Trident Operations

The Trident Stream class provides a number of methods that modify the content of a stream. The Stream.each() method is overloaded to allow the application of two types of operations: filters and functions.

For a complete list of methods in the Stream class, see the Trident JavaDoc.

Filters

Trident filters provide a way to exclude tuples from a Stream based on specific criteria. Implementing a Trident filter involves extending BaseFilter and implementing the isKeep() method of the Filter interface:

boolean isKeep(TridentTuple tuple);

The isKeep() method takes a TridentTuple as input and returns a boolean. If isKeep() returns false, the tuple is dropped from the stream; otherwise the tuple is kept.

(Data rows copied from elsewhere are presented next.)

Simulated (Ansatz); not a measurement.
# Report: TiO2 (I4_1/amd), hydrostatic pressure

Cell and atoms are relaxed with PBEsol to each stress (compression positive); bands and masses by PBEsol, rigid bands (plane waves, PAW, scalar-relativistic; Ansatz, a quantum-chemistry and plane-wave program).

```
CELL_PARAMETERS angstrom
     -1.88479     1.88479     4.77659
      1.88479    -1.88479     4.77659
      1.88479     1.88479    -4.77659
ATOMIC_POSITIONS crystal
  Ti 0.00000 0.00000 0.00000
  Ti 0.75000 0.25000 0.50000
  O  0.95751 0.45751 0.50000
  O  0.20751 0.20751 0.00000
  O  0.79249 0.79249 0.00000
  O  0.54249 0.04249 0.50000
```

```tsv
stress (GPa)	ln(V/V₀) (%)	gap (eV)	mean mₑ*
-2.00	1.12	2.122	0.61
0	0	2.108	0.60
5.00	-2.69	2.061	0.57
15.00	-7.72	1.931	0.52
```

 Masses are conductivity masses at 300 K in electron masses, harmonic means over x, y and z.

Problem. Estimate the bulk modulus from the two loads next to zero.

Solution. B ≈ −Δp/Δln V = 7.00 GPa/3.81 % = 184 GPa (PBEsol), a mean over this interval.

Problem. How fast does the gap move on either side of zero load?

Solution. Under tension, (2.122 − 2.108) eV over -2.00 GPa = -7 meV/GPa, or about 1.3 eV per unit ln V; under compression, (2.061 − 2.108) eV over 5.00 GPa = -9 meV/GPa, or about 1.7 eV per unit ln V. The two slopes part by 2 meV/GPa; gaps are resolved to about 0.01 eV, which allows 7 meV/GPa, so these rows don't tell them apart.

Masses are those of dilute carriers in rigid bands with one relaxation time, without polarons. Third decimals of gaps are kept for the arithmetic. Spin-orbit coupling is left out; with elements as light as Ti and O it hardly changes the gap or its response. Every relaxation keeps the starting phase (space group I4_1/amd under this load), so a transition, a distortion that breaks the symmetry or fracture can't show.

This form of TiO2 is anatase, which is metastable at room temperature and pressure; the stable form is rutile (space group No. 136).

For example, to exclude words with fewer than three characters from the word count, you could apply the following filter implementation to the stream:

public class ShortWordFilter extends BaseFilter {

          public boolean isKeep(TridentTuple tuple) {
              String word = tuple.getString(0);
              return word.length() > 3;
          }
      }

Functions

Trident functions are similar to Storm bolts, in that they consume individual tuples and optionally emit new tuples. An important difference is that tuples emitted by Trident functions are additive. Fields emitted by Trident functions are added to the tuple and existing fields are retained. The Split function in the word count example illustrates a function that emits additional tuples:

  public class Split extends BaseFunction {

    public void execute(TridentTuple tuple, TridentCollector collector) {
      String sentence = tuple.getString(0);
      for (String word : sentence.split(" ")) {
        collector.emit(new Values(word));
      }
    }
  }

Note that the Split function always processes the first (index 0) field in the tuple. It guarantees this because of the way that the function was applied using the Stream.each() method:

stream.each(new Fields("sentence"), new Split(), new Fields("word"))

The first argument to the each() method can be thought of as a field selector. Specifying “sentence” tells Trident to select only that field for processing, thus guaranteeing that the “sentence” field will be at index 0 in the tuple.

Similarly, the third argument names the fields emitted by the function. This behavior allows both filters and functions to be implemented in a more generic way, without depending on specific field naming conventions.